4. VGGSound-Hard Benchmark: A Metric for "Temporal Alignment Under Intra-Class Interference"

Existing benchmarks (VGGSound-Clean, MUSIC-Clean) involve target and interference sounds from different categories, which can be distinguished by semantics alone, failing to test temporal alignment. The authors constructed a hard benchmark from the VGGSound test set: they grouped samples by category, calculated pairwise cosine similarity using CLAP audio encoders, and selected pairs with the highest scores, yielding ~2000 intra-class candidates. These were mixed following the CLIPSep synthesis pipeline. Finally, manual verification was performed based on two criteria: (1) The video must contain actions with discernible rhythmic/temporal structures (excluding horn sounds without visual cues) so annotators can infer timing; (2) The target source must be on-screen. This resulted in 118 high-quality pairs with homogeneous semantics but distinct temporal patterns, forming VGGSound-Hard.

Loss & Training¶

The training objective is the conditional flow matching loss \(\mathcal{L}_{\text{CFM}}\). At inference, classifier-free guidance (CFG) is used: the visual condition \(e\) is randomly replaced with a "null" embedding during training. Sampling follows: \(\hat{v}(x,t,e;\theta)=s\cdot v(x,t,e;\theta)+(1-s)\cdot v(x,t,\varnothing;\theta)\), with a guidance scale \(s=4.5\) to balance quality and diversity. Calculations use the Euler method with 25 steps by default. Audio is standardized to 16 kHz, 80-bin Mel-spectrograms, hop size 256, and 8-second segments.

Key Experimental Results¶

Main Results¶

Evaluation is performed across semantic alignment (CLAP for audio-audio \(S_{A\text{-}A}\), ImageBind for audio-video \(S_{A\text{-}V}\)) and temporal synchronization (alignment accuracy \(T_{A\text{-}V}\)).

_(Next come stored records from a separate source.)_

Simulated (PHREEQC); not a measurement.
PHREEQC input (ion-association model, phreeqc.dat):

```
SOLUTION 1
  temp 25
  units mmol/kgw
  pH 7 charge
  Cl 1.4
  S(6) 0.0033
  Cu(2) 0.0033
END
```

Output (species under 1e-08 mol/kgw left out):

Dataset	Metric	AlignSep	OmniSep	CLIPSep
VGGSound-Clean	\(S_{A\text{-}A}\uparrow\)	73.38	70.83	66.74
VGGSound-Clean	\(T_{A\text{-}V}\uparrow\)	96.88	81.25	79.17
Music-Clean	\(T_{A\text{-}V}\uparrow\)	66.67	68.89	51.11
VGGSound-Hard	\(T_{A\text{-}V}\uparrow\)	95.76	76.27	85.59

The critical comparison is temporal alignment on VGGSound-Hard: AlignSep 95.76% vs OmniSep 76.27%. OmniSep performs decently on simple VGGSound-Clean via strong semantics but drops significantly on the hard benchmark, proving "semantics alone are insufficient." Subjective MOS also shows AlignSep leading in almost all dimensions.

Ablation Study¶

The number of denoising steps (ODE steps) represents the core efficiency-quality tradeoff:

Configuration	VGGSound-Clean \(T_{A\text{-}V}\)	VGGSound-Hard \(T_{A\text{-}V}\)	FPS (Throughput)
AlignSep (Step=5)	85.42	88.14	5.56
AlignSep (Step=10)	92.71	94.07	4.00
AlignSep (Step=25)	96.88	95.76	2.17
AlignSep (Step=50)	95.83	93.22	1.35
AlignSep (Step=100)	96.88	93.22	0.72
Rectified Flow (Step=100)	84.38	92.37	0.77

Key Findings¶

25 steps is the sweet spot: \(S_{A\text{-}V}\) increases from steps 5 to 25 (64.47→73.38) and saturates thereafter. \(T_{A\text{-}V}\) reaches 96.88 at 25 steps; further steps do not provide meaningful gains. 25 steps achieve 2.17 FPS, about 3x faster than 100 steps.
VQSS requires fewer steps than general generation: Because the mixture audio already contains most of the target content and the video provides frame-level constraints, it does not require as many steps as text-to-audio. 10 steps still maintain \(T_{A\text{-}V}\approx 92\text{--}94\), suitable for real-time scenarios.
Rectified Flow significantly degrades in VQSS: At 100 steps, RF \(S_{A\text{-}V}\) is only 57.36 (vs 73.64 for diffusion), confirming that deterministic trajectories "average" results in multi-modal posteriors.
More temporal information is better: As the reference frame rate (FPS) increases, AlignSep's alignment accuracy rises from ~0.76 at 0.25 FPS to ~0.95 at 4 FPS. Conversely, the semantic-only CLIPSep stays flat at 0.81, showing no sensitivity to visual temporal resolution.

Highlights & Insights¶

"Temporal Concatenation" as a structural prior: Directly concatenation video features expanded in the time dimension to audio latents locks in frame-level correspondence, avoiding the risk of "soft" alignment in cross-attention.
Analysis of non-smooth multi-condition flows: Attributing the failure of Rectified Flow to the multi-modality and lack of error correction in posteriors applies to any "strongly conditioned, multi-modal" generative task.
Generative paradigm eliminates spectral holes: Generating the full waveform instead of applying a mask to the spectrum bypasses artifacts typically found in masking methods when frequency bands overlap.
Construction of VGGSound-Hard: Using intra-group similarity to select intra-class pairs and manually verifying temporal cues is a generalizable recipe for creating hard samples that test temporal alignment.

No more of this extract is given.